Friday, April 27, 2012

Ian Glazer - Gartner: A Few Thoughts from the InCommon ConFab




This week, I had the pleasure of presenting to this year’s InCommon ConFab. Jacob Farmer of Indiana University and the rest of the InCommon team put together a great day and half program. Putting people like Bob Morgan (University of Washington), Ken Klingenstein (Internet2), and Anil John (GSA FICAM) on stage to talk about federated identity not only challenges the audience but also the speakers. Even though Bob, Ken, Anil, and I all had different perspectives there some shared themes.


Federated authorization is the real game… a few people are playing it


The predominant focus of federation has been to establish single sign-on, but federated authentication is just a small part of the much larger federated identity game. Even where some communities of interest such as aerospace and defense, education, and the US federal government have formed to foster federated environments, the maturity of federated authorization is quite immature, especially compared to that of authentication. Simply put, it is what happens after SSO that should be our keen interest. BTW, I’ll have more to say on this throughout the year and have a talk on it at Catalyst as well.

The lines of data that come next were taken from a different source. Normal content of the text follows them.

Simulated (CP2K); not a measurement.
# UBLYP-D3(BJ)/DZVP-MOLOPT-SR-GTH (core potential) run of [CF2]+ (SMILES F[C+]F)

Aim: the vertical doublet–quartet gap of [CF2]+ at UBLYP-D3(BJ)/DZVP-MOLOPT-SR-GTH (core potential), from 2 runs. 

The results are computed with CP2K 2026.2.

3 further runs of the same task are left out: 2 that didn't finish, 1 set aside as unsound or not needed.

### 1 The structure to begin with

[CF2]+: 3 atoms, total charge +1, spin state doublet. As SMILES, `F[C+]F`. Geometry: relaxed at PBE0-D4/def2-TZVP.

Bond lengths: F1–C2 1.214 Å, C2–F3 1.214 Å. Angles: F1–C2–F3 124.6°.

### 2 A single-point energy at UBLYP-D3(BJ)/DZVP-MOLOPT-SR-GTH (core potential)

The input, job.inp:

Context is key but we aren’t sure what it is


Each of us acknowledged that importance of context, especially in authorization and privacy-related scenarios. But an astute audience member pointed out that none of us had defined it. I’m still working this out but here’s an early set of thoughts. Strictly speaking, context attributes are what’s left over when you eliminate subject and resource attributes. But what is that? I can think of at least two set: external and shared attributes. External attributes include time of day, current load on the server, and weather conditions. Shared Attributes are, as the name implies, attributes shared by subjects and resources such as relationship. This is an incomplete set and the problem of defining and representing context definitely needs more than just a few of us tinkering with it.


Speaking of that… I’ll be at IIW next. Anyone interested in kicking either federated authorization and/or context around? See you in Mountain View.